A finance trial involving 10 defendants opens at the Vatican on July 27, 2021. / Vatican Media.

Vatican City, Nov 5, 2021 / 12:00 pm (CNA).

After Italian media reported this week that Vatican prosecutors had fulfilled a court order to hand over missing evidence in a major finance trial, a group of lawyers of the defense complained on Thursday that portions of the video files of depositions were missing.

The joint statement was released on Nov. 4 by lawyers representing six of the 10 defendants facing trial on fraud and other financial charges related to the Vatican Secretariat of State’s 350 million euro ($404 million) purchase of a London investment property.

Among the lawyers who signed the statement is the legal representative of defendant Cardinal Angelo Becciu, the highest-ranking cleric to be tried by the tribunal of Vatican City State in recent history.

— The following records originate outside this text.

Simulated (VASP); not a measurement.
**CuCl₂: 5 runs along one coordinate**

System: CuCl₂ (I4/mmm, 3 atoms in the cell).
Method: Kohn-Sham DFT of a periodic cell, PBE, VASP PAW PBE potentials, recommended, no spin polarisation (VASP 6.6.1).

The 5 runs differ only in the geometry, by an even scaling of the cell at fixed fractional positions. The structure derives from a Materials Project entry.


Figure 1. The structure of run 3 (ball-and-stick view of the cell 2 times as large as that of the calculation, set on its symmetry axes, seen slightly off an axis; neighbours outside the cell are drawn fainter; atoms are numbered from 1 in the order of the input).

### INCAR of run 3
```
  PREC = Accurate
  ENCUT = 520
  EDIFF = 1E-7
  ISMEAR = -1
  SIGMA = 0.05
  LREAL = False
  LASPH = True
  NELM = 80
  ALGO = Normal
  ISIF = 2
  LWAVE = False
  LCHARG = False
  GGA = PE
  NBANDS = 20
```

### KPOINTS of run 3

The lawyers said they received news that prosecutors — also called promoters of justice — had filed “an impressive amount of recordings, spread across 52 DVDs,” but “we found that excerpts of statements were omitted from the recordings.”

“The deposited material is therefore still incomplete,” they commented.

The material included the videotapes of at least five separate interviews with Msgr. Alberto Perlasca, the former director of the administrative office at the Secretariat of State.

Perlasca, once a major suspect in Vatican investigations, has not been charged with any crimes since voluntarily submitting himself to extensive questioning in 2020 and earlier this year.

According to the defense attorneys’ statement, the videos of Perlasca’s testimony contained “omissions,” which prosecutors said were due to “investigative needs.”

Perlasca was Becciu’s former chief deputy at the Vatican’s Secretariat of State. In that position, he signed off on aspects of the London real estate purchase at the center of the historic trial, which started at the end of July.

At an October hearing, judges ordered Vatican deputy promoter of justice Alessandro Diddi to make evidence from Perlasca’s interrogations available by Nov. 3. The court is scheduled to reconvene for the next hearing on Nov. 17.

The order came after the defendants’ lawyers took issue with what they considered to be significant procedural missteps by the prosecution.

In their Nov. 4 statement, attorneys again invoked arguments made in the October hearing, noting that in July, Diddi “declared himself ready to deposit all the audiovisual material,” but “on Aug. 9, he had not complied … citing reasons of privacy.”

“Once again the defense and the court itself will not be in a position to have access to the complete material acquired during the investigations, which the court has repeatedly ordered the promoter to deposit,” they said.

The Italian news agency AdnKronos reported on Nov. 4 that more than 100 hours of video and audio files were handed over by the prosecution, of which around 2% is missing, “because it is linked to facts that are not relevant to the trial.”

At the hearing of July 27, Diddi said that Perlasca’s statements were better described as “depositions” than “interrogations,” and that in his early interviews he “had to make statements on other facts.”

He also defended the taking of most of Perlasca’s statements without the presence of his lawyer, claiming that, contrary to arguments by the defense, it did not constitute “a procedural violation.”